Metro Weekly

2012: The Year in Review

Sticking to an LGBT perspective, the year rode a relatively rising trajectory


MARCH

On the first day of March, Gov. O’Malley signed Maryland’s marriage-equality bill, setting in motion the referendum battle to follow. The Human Rights Campaign, an ally in securing Maryland marriage, named a successor to outgoing Executive Director Joe Solmonese. Chad Griffin, a leader in the fight against California’s Proposition 8 as a founder of the American Foundation for Equal Rights, would take the top spot June 11.

A final farewell for the late Frank Kameny, scheduled for March 3 at Congressional Cemetery, was put on hold indefinitely as legal squabbling arose between Kameny’s sole heir, Timothy Clark, and longtime associates of Kameny. While the community would surely welcome a month in which the only mention of death involved legal wrangling, March instead followed January and February’s lead. On March 7, Jared Neff, booking manager for D.C.’s Shakespeare Theatre Company, died of pneumonia-related complications. He was 30.

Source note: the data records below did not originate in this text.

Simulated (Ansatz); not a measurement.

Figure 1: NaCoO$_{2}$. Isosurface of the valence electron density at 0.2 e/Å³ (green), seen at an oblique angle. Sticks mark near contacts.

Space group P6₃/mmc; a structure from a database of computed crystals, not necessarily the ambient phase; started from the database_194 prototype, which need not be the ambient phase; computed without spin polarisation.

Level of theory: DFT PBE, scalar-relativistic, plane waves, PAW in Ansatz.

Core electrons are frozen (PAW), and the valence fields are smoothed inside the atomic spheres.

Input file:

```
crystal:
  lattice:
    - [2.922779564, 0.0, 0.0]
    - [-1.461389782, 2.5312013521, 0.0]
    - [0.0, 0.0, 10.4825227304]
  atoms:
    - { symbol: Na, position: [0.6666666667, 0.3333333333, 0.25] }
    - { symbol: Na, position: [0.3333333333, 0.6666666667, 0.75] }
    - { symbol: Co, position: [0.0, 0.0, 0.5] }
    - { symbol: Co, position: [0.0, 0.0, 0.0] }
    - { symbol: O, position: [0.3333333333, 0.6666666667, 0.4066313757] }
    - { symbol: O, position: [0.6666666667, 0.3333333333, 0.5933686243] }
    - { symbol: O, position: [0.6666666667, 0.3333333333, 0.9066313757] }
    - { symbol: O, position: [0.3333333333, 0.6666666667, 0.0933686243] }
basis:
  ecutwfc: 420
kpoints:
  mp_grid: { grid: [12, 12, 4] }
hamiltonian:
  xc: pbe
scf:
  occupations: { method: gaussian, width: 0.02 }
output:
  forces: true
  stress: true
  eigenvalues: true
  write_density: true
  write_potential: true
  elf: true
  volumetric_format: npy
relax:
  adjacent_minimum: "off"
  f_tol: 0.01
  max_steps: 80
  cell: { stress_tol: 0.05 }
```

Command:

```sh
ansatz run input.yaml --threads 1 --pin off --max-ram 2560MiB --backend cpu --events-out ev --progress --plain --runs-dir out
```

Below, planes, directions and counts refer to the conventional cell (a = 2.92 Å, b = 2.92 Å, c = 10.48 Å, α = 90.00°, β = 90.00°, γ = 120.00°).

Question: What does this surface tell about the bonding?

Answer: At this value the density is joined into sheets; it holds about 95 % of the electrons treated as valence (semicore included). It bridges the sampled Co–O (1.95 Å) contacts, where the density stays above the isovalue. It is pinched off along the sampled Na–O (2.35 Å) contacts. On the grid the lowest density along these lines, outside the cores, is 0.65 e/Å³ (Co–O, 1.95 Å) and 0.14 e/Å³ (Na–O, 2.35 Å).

Neff’s death wasn’t the only news that shook the community in March. In an early morning incident at the Columbia Heights IHOP Restaurant, anti-gay slurs escalated to a gunshot. The victim of that March 11 shooting survived, but the violence did not stop. On March 12, a gay man was attacked at the corner of Georgia Avenue and Irving Street NW, beaten and robbed by a group shouting homophobic epithets. Days later, March 20, hundreds marched through Northwest D.C. to protest crimes against the LGBT community.

In a sort of victory for at least one member of the LGBT community, the Catholic Archdiocese of Washington announced March 9 that it had put Father Marcel Guarnizo on administrative leave. In February, Guarnizo denied Holy Communion to Barbara Johnson, a lesbian, at her mother’s funeral.